Cross-Smith’s thrilling debut novel, Whiskey and Ribbons, is as immediate and compelling as music. Her three lovers tell their stories, each turning over what we think we know, creating a moving triptych on love, desire, and grief, and the unexpected families life makes for us.
This is one of those rare books that I will hang onto and read again. It is exquisitely tender, bluntly honest, emotionally raw, and one of the best love stories I’ve ever read. It was heartbreaking and hopeful. I cried with and for Evi, and fell a little bit in love with Dalton. What a great story of family and love and friendship and brotherhood.
Be sure to read the author’s journey to finally writing this story as a full novel.

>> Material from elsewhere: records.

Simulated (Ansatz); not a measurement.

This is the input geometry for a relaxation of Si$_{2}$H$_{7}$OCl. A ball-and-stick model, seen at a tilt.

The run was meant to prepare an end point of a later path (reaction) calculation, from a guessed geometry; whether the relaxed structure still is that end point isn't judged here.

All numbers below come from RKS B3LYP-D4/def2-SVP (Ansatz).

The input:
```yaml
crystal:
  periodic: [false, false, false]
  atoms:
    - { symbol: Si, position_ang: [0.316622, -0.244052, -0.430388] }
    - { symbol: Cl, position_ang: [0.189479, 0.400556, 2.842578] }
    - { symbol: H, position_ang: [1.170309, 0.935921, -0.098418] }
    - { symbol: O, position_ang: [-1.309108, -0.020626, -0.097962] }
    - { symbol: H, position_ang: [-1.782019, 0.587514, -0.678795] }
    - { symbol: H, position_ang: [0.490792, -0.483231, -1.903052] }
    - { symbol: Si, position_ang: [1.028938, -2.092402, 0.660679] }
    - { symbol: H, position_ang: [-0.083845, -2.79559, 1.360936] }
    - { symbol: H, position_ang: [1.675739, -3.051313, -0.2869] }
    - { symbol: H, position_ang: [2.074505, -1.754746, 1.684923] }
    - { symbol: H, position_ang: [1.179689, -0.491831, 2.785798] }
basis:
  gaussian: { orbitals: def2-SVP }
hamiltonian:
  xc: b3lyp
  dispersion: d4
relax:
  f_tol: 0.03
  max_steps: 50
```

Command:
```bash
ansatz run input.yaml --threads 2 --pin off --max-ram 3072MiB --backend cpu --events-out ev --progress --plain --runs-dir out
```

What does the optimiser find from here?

The title Whiskey and Ribbons is derived from a toast delivered by Eamon, one of three narrators in this psychological treatment of love spun unexpectedly and repercussively awry. “Women, you are sleek and gorgeous. You hold us together, you’re the ribbons,” Eamon says, yet we hear this speech as his brother, Dalton’s, memory, for the reader learns at the start that the toast maker is dead. Eamon and Dalton have grown up together as brothers, yet the ties that bind are unusual and not honestly revealed for what they are until well into the story. Author Leesa Cross-Smith holds the reader captive in language so creative and au currant that we identify with both well-drawn characters and readily understand why Eamon’s wife, Evangeline, weighs issues of loyalty between the two charismatic young men, though one is alive and the other is dead. That Evangeline is a new mother, having given birth to Eamon’s son after his death as an officer in the line of duty is the dilemma, for who is she to turn to in her prostrate grief but a brother-in-law who equally grieves? Three vantage points are entwined to tell this one story of familial connections, in a seamlessly crafted, roiling momentum that will have you thinking they each have a justifiable point. All praise this spell-binding debut author. Leesa Cross-Smith has penned an uncommon novel in a voice you won’t easily forget.
This novel was a simply gorgeous read from beginning to end. Leesa Cross-Smith has created three truly lovable characters within a beautiful if not unconventional love story. This is a story of heart-wrenching loss. Evangeline has just lost the love of her life, and brutally so. But ‘Whiskey and Ribbons’ is also a story of new beginnings, of forgiveness, the working through the struggle with the ‘never-gonna-be-able-to-let-go’ tension burning at the heart, and tending to the tender shoots of new love, which feel more like an extension of the old. The writing voice is so wonderful, so soulful, the telling of love, and the complexity of all the ties that bind, written in an incredibly sensual, and honest style. This is brilliant work. Put simply. I loved this book.